Citing complaints of signal loss by its satellite radio customers in New York City and other major markets, Sirius XM has asked the FCC to intervene in a dispute in which Sprint has fingered wireless transmission facilities owned by T-Mobile US as the cause of the interference. In documents filed with the FCC, Sirius described the disturbances—which were first detected a year ago in New York City—as “alarmingly severe, extensive and frequent.” After satellite radio listeners in that market reported abrupt losses in service during portions of the morning commute, Sirius conducted drive tests through which Sirius determined that cell phone transmitters operated by T-Mobile were interfering with Sirius signals.
According to Sirius, the problem became increasingly apparent as T-Mobile ramped up deployments of fourth-generation wireless broadband services that use spectrum in the Advanced Wireless Services-1 (i.e., 1710-1755 MHz/2110-2155 MHz) band. Although the closest channels under the control of Sirius consist of satellite downlinks and earth station receive frequencies in the 2300 MHz band, Sirius claims that the interference is attributable to an anomaly in which two adjacent airwaves have combined to create a third which is disrupting Sirius’s service. Warning that the problem is likely to worsen as T-Mobile continues to upgrade its network and add wireless broadband subscribers, Sirius has asked T-Mobile to contribute to the cost of a remedy, which could include the addition of ground-based transmitters to the Sirius network that could offset interference.
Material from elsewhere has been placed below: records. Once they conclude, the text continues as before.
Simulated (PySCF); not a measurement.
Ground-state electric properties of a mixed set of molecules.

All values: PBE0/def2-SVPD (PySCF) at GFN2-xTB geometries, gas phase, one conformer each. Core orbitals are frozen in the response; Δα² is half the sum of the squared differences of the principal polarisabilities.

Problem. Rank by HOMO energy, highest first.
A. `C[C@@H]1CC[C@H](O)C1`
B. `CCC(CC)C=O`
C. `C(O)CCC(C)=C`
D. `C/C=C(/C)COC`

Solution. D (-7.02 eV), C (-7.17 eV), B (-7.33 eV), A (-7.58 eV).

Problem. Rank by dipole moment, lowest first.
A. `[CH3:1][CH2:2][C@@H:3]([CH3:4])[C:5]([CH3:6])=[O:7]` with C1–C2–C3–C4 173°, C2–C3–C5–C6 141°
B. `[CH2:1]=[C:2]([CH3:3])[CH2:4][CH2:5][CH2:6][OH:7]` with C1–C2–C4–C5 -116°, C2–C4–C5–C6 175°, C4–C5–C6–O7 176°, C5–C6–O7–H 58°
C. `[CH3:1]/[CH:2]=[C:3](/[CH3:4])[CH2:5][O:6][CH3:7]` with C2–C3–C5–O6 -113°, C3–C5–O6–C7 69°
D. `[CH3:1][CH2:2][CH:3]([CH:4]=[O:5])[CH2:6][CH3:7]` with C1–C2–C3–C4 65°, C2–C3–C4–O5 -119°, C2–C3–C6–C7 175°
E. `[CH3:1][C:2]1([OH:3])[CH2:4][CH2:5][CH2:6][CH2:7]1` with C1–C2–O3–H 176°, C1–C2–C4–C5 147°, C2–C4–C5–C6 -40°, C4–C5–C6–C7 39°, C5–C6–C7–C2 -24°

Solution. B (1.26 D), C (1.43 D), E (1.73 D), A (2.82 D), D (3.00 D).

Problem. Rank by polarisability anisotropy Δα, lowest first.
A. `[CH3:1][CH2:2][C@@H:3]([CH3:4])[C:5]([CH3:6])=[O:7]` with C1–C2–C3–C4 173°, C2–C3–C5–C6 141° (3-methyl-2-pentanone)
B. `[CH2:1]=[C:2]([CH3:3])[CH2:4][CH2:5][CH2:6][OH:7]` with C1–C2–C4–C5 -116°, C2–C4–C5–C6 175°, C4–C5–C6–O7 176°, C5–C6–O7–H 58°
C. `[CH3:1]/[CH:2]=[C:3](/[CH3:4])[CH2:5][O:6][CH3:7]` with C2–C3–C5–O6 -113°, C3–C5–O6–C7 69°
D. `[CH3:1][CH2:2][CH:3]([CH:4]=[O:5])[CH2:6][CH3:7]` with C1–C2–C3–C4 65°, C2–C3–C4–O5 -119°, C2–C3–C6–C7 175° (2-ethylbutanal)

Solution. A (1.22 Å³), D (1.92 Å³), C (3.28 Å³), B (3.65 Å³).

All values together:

Insisting that T-Mobile is operating its FCC-licensed frequencies in a manner that complies fully with FCC rules and license terms, T-Mobile senior engineering director Steve Sharkey countered that the problem is actually caused “by inadequate filtering in Sirius XM receivers.” While Sharkey promised that his company will work with Sirius “to identify ways they can fix their problem,” he maintained that T-Mobile is not obligated to shoulder the cost of equipment fixes required by Sirius. Noting that the airwaves in question have been used by both companies for years, a senior FCC official confirmed that agency staff members are working to identify the cause of the problem.